As climate change threatens Kenya’s tea plantations, some tea farmers are changing their crops to other crops to supplement their income.
The world’s most prominent black tea exporter, formerly known for its ideal tea-growing conditions, is now seeing the impacts of climate change.
Temperature increases, floods, and drought all pose a danger to tea plantation livelihoods. According to the man, Gabriel Mwatha Mbugua a tea farmer who has just converted to producing pineapples on a portion of his property.
Mbugua’s tea was planted in 1959 when the climate was dry and there was a lot of rain. The tea was being plucked four times a month, after every seven days. “These days, when we moved on, the climate changed. When it changed, we are not getting as much rain as we used to get then. So now, instead of four times, we do it two times”, he said.

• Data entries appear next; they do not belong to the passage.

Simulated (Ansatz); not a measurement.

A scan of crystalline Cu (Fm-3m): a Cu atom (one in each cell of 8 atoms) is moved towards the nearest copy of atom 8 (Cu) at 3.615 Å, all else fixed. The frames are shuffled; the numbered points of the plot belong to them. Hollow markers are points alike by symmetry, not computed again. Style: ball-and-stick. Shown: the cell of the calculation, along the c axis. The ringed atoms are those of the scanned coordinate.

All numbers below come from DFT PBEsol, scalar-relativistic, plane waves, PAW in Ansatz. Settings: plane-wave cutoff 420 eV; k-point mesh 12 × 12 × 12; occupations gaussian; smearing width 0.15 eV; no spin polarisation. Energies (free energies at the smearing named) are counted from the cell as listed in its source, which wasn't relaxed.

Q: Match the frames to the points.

A May 2021 study conducted by charity Christian Aid claims that the climate in Kenya’s ideal tea-growing region would shrink by almost a quarter by the year 2050 due to climate change. As a result, farmers and workers alike would be negatively affected.
“By 2050, the area that we are growing tea is going to like behalf of what there is, says Veronica Ndetu, a Kenyan-based climate change specialist. The area is also going to be unsuitable in terms of the soils, suitability of the soil, and also the rainfall amounts”, she said.
Kenya’s tea industry contributes about 4% of its Gross Domestic Product (GDP). The Christian Aid report recommended cutting emissions to prevent climate change from accelerating harm caused to tea-growing regions. But as experts mount warnings about the dangers of climate change, Kenya’s tea growers are already witnessing a drop in production.